India Today: Economy, Politics and Society by Stuart Corbridge, John Harriss and Craig Jeffrey (Cambridge and Malden: Polity Press), 2013; pp xiv + 384, £18.99 (pb).

The 13 theme-based chapters in the book are the authors’ answers to 13 questions that appear as chapter titles. Some of these questions are: “How have the poor fared (and others too) in India?”; “How did a ‘weak’ state promote audacious reform?”; “Has India’s democracy been a success?”; “Does caste still matter in India?”; and other questions regarding Hindu nationalism, rural dislocations, civil society, position of Indian women, etc. I am surprised though that this wide-ranging work leaves out India’s foreign policy and the growing economic and political role the country has assumed in international relations (the authors very briefly allude to this in the last two pages of the book).

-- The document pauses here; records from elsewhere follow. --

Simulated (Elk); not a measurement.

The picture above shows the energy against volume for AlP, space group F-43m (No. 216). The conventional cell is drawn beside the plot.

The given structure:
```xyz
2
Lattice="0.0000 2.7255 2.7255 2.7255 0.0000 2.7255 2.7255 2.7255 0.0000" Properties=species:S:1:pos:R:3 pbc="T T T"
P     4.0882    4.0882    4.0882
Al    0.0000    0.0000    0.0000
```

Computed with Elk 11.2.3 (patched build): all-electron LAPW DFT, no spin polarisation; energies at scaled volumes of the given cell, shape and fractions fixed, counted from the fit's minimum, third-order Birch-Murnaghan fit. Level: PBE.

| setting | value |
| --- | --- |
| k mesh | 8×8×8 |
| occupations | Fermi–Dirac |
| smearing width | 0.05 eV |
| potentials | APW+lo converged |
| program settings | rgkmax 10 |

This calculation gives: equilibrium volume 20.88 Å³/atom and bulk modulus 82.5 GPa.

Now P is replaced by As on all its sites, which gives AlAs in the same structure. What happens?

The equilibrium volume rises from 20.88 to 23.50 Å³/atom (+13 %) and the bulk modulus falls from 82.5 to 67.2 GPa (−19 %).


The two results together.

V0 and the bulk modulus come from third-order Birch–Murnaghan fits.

The questions asked by the authors (or similar ones) form the core of much of the current debate on contemporary Indian politics. And, as the 16th general elections close in, these discussions have become more intense and animated. Opinions are strong as also divided on the state of poverty, economic growth and redistribution, effectiveness of government, functioning of democracy, status of women, etc. The recent assembly elections in five states (2013) have revealed that there has been a general dissatisfaction with Congress-led governments in the states and the centre. The Congress has come under criticism for corruption, inefficiency and inflation. The Bharatiya Janata Party seems to have been far more successful in providing effective government in the states led by it. It even received tremendous public backing in these elections.